- 3 months ago
This was much longer than intended so thank you if you made it to the end!
I’m mostly writing this because I’m so disappointed and just a fluster of emotions today. A bit of background – there are a handful of apartment complexes on the street where I live, and since most of the residents have been under stay at home orders, I’ve gotten to know people that have lived next door for years but our paths have never crossed. There’s now a small group of residents that get together a couple times a week to hang out, and it’s made staying at home a little easier. One of the people in the group is a man I see on my daily commute (when I’m commuting) but we’ve never interacted before aside from a cordial good morning. For the past month, we’ve been seeing each other, but taking things slowly as we live not far from each other and we want to avoid a messy situation down the road. We haven’t slept with each other, but we’ve become quite close and spend lots of time together.
Straight away, it seemed to be going well. He had a list of things he talked about pretty fast – kids, buying a home, his dealbreakers. I am in my early 30s and he is in his late 30s so I assume it’s just as well to get it all out in the open. So I shared with him my singular dealbreaker – drinking. I grew up around alcoholics and it’s something I can’t deal with. I will have a drink on special occasions, or occasionally at a sporting event or something, but for the most part, I don’t even socially drink. I had BAD experiences as a child. Things like sitting up all night to make sure family members didn’t choke on their vomit. It’s just something I can’t be around. He works in psychiatry and said that while he was guilty of drinking too much on weekends, he understood where I was coming from, he saw enough of the things I described at work, he could get it under control.

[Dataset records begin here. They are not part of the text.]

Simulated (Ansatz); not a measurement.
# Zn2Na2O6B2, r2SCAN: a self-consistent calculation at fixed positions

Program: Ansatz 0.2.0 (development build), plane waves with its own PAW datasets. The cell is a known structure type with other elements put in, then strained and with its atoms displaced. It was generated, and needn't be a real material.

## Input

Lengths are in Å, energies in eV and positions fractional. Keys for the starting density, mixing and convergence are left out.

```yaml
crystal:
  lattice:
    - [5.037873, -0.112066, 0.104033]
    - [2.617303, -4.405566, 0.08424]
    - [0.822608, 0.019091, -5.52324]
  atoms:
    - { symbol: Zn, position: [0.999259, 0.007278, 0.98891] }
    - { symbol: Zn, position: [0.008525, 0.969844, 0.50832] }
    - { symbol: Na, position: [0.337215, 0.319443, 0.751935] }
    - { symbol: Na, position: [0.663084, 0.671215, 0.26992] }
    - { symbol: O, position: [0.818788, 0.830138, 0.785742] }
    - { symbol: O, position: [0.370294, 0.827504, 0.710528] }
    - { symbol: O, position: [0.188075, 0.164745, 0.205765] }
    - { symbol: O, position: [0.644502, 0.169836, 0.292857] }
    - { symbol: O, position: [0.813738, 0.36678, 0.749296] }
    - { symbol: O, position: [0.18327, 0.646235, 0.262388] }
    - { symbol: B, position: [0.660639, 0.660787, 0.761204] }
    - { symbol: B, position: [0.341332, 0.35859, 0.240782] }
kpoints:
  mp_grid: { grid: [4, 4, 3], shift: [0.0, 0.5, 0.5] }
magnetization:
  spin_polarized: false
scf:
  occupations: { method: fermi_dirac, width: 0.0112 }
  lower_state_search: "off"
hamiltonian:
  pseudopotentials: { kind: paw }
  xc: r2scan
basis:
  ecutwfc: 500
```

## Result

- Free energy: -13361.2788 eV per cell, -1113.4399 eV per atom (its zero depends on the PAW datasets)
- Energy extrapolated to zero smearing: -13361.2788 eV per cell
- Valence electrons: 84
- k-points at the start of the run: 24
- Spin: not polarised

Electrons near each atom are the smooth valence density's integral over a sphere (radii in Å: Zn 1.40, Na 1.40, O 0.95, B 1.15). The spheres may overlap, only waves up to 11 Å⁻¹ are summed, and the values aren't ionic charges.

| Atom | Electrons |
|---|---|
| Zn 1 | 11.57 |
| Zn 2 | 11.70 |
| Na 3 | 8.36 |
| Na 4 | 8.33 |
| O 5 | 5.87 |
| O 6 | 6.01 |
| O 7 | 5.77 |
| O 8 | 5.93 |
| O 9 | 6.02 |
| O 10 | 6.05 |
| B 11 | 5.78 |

Well, apparently not. For the past two weekends, he has made my life a nightmare. We agreed to not speak on the weekends while he is drinking with friends, but obviously when he drinks he’s too drink to remember what we agreed on. Last weekend I went out to run an errand for an elderly neighbor and he blew up and accused me of sleeping with someone else. And yesterday, he showed up outside my apartment at 2 in the morning in his underwear and started shouting. I didn’t respond and then I got a slew of angry texts. Some of the highlights: I’m a bitch, I’m an unfeeling slut, I should move the f*uck out of my apartment so he never has to see my again, I’m going to die alone, no man will ever put up with going without sex for 3 weeks, I’m crazy because I don’t drink, I’m the craziest b*itch he’s ever met, his friends have told him he deserves better and on and on and on.
And as I type this, I’m embarrassed and humiliated. Because my only option is to just cut this guy out of my life cold turkey because he’s a nutjob, but the stuff he said was so mean that I just feel horrible today. But I’m too old for this nonsense.
This morning I was outside helping my neighbor when he came over and acted as if nothing had happened. I told him I have no interest in seeing him again and he was legitimately taken aback, telling me I’m so negative and sensitive, and how could the things he said when he was drunk negate a month of good things. And honestly, I don’t know how he even works in psychiatry because yikes.
I just really needed to vent. Any words of encouragement are very much appreciated today. Thanks for reading if you made it to the end of this mini drama.